TV tuner + video streaming over VNC

2

I have a dell precision laptop, with Nvidia graphics card. I am able to watch TV on it using a TV tuner card.

I installed TightVNCserver on it, and am able to connect to it locally through a second PC at home.

Now, problem is, even if TV is playing fine on the laptop, on the VNC client screen, it does not show the video but a blank space (in the window where TV is playing).

How do I ensure the video gets streamed? As the laptop and PC are connected through a HUB, and I am using local IP address to connect, I don't thing bandwidth will be any problem.

tester

Posted 2011-04-29T08:58:06.230

Reputation: 43

Answers

1

As @Matt Jenkins pointed out, this doesn't work because of the way overlays are displayed.

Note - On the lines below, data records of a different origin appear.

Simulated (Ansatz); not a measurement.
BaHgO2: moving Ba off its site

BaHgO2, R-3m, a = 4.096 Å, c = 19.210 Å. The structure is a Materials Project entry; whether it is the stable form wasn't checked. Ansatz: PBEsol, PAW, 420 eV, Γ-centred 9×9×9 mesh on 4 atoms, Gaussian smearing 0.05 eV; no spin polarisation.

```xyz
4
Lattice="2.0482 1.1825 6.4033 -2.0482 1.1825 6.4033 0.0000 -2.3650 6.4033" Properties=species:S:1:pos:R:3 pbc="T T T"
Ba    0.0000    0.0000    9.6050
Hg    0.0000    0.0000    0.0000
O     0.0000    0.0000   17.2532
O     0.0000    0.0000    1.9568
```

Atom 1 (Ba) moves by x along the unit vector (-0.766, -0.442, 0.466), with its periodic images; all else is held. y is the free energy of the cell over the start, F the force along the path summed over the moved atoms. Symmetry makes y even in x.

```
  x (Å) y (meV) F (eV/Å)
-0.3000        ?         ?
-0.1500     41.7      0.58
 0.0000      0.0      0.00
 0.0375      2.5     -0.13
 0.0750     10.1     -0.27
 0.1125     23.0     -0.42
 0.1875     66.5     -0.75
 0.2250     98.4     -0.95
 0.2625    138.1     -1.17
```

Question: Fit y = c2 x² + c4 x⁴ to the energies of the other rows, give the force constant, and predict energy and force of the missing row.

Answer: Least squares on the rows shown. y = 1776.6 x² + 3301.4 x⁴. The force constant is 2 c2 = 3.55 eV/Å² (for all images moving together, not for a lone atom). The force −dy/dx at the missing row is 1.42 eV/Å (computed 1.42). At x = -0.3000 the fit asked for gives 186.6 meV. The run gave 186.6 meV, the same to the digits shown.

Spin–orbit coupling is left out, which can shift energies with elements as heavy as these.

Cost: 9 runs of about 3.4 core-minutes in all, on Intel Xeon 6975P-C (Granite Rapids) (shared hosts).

In addition, you might not be able to get the full video frame rate over VNC as VNC is optimized to show images rather than full-motion video.

What you can do is stream the video from your TV capture card to the local network using several streaming technologies, for example with VLC Media Player. There are a couple of guides online, here's an older one, here seems to be a newer one, but the steps should roughly be the same. You can then connect with your laptop to the streaming server and watch the video with, for example, VLC.

slhck

Posted 2011-04-29T08:58:06.230

Reputation: 182 472

thanks... this is exactly kind of resource i was looking for after Matts answer.... bit complex though... having hard time figuring out... the vlc interface has changed and can't even see the port :(... trying – tester – 2011-04-29T10:03:48.080

@tester I added another Howto Link I've found. – slhck – 2011-04-29T10:08:54.233

0

The TV image is not being displayed by the computer as such, but is using what is known as an "overlay". This is where the TV card sends the data direct to the video card to be displayed in a specific location on the screen.

Different player software may be able to display it as actual graphics on the screen.

However - streaming raw video takes a huge amount of bandwidth. You would be far better off streaming the video separately from the desktop image using a compressed video codec. There are many types of software that can do this for you - Microsoft do a free one (I forget what it's called now - they renamed it recently - do a google for it).